Documents Relating to New Zealand's Participation in the Second World War 1939–45: Volume III
466 — The Secretary of State for Dominion Affairs to the acting Prime Minister of New Zealand1
The Secretary of State for Dominion Affairs to the acting Prime Minister of New Zealand1
Following for the information of the acting Prime Minister is a summary of the broad conclusions of an appreciation by our military advisers, dated 28 April 1945, on the Japanese strategy and capacity to resist:
‘1. The conclusions have taken into account approved and probable Allied operations, have assumed that Germany is defeated by 1 July 1945, and that Russia does not declare war on Japan before 1 October 1945.
‘2. The fall of the Koiso Government and its replacement by the Suzuki Government is not in itself significant.2 The constitution of the new Cabinet and the evidence available of its intentions suggest that, while Japan may be prepared to limit her ambitions in China and attempt to buy off Russia, she has no immediate intention of trying to negotiate a compromise peace with Great Britain and America, as the Japanese Government do not believe such a peace could at present be obtained.

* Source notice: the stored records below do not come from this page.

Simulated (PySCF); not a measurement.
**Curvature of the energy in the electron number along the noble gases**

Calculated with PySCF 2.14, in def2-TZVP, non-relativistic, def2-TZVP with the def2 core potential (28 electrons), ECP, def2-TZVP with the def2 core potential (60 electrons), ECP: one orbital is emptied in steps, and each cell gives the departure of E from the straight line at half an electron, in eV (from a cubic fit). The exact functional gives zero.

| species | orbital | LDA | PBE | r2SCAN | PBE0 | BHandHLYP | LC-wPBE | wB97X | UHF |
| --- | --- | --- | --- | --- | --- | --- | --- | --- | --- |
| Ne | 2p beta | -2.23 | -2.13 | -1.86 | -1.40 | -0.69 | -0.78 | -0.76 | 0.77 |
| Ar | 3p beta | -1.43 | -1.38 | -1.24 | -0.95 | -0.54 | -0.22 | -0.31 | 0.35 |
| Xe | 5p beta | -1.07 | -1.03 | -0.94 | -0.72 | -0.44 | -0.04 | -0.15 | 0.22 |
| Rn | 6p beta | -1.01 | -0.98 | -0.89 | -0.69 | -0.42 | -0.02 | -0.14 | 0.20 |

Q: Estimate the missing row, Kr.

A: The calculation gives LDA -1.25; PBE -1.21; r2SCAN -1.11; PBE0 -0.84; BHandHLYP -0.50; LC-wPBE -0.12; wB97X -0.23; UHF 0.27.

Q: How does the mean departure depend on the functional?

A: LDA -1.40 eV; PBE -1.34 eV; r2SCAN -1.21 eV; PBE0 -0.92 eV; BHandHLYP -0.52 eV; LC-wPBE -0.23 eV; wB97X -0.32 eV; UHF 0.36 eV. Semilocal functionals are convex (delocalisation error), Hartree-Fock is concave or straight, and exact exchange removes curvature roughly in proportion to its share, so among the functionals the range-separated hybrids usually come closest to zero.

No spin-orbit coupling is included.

‘3. The possibility cannot be excluded that, under the impact of the defeat of Germany and the intervention of Russia, the Japanese, rather than see the entire country laid waste, might later, under a new Government, be prepared to accept peace tantamount to unconditional surrender, though not necessarily so described to the Japanese people.
‘4. The Japanese Government have no illusions about the seriousness of the situation. The dominant features in Japanese eyes are the threat of imminent invasion, the likelihood of Russian intervention, the mounting Allied bombing offensive, the severance of the inner from the outer zone, acute Japanese logistic difficulties, and the hopeless inadequacy of Japanese forces and war production.
‘5. The Japanese strategy in the inner zone is to try to build up as quickly as possible the defence of the islands of Japan and Manchuria, page 498 Korea and northern China. Japan appreciates that the invasion of Japan by Anglo-American forces is more imminent than the invasion of Manchuria by the Russians.
‘6. Japan's strategy in the outer zone, where her forces have little prospect of further reinforcement, or even replacement, from the inner zone, is to prolong her defence of Burma while concentrating small land forces in defence of key areas of Malaya, Siam and Indo-China, where they can best hope to pin down the maximum Allied forces and prevent the British in the Indian Ocean linking up with the Americans in the Pacific and so becoming available for the final battle of Japan. At the same time they are apprehensive of Allied attacks from the north-east on Borneo, and thereafter on the coast of French Indo-China.
‘7. Japan's war production, hampered by inadequate transport within the inner zone and subject to ever-increasing destruction by Allied bombers, will continue to decline.
‘8. For the defence of the inner zone Japan may deploy by 1 October 1945 some ninety-six divisions with a total strength of some 3,100,000 men, but these forces are still widely scattered and an acute shortage of shipping will prevent the rapid transfer of uncommitted forces to the battle area. The bulk of the Japanese air force and navy are already concentrated in the inner zone. These forces will be increasingly used in a suicide role.
‘9. In the outer zone Japan's land forces are already small and likely to be subjected to further serious losses by operations in Burma, by further Allied operations in South-East Asia and the South-West Pacific, and by normal wastage. By April 1946 they will be incapable of anything save purely delaying actions. Japanese air and naval forces in this zone already have nothing but a small nuisance value.’
2 General Kuniaki Koiso succeeded General Tojo on 19 Jul 1944 as Prime Minister; he resigned on 5 Apr 1945 and was succeeded by Admiral Baron Suzuki.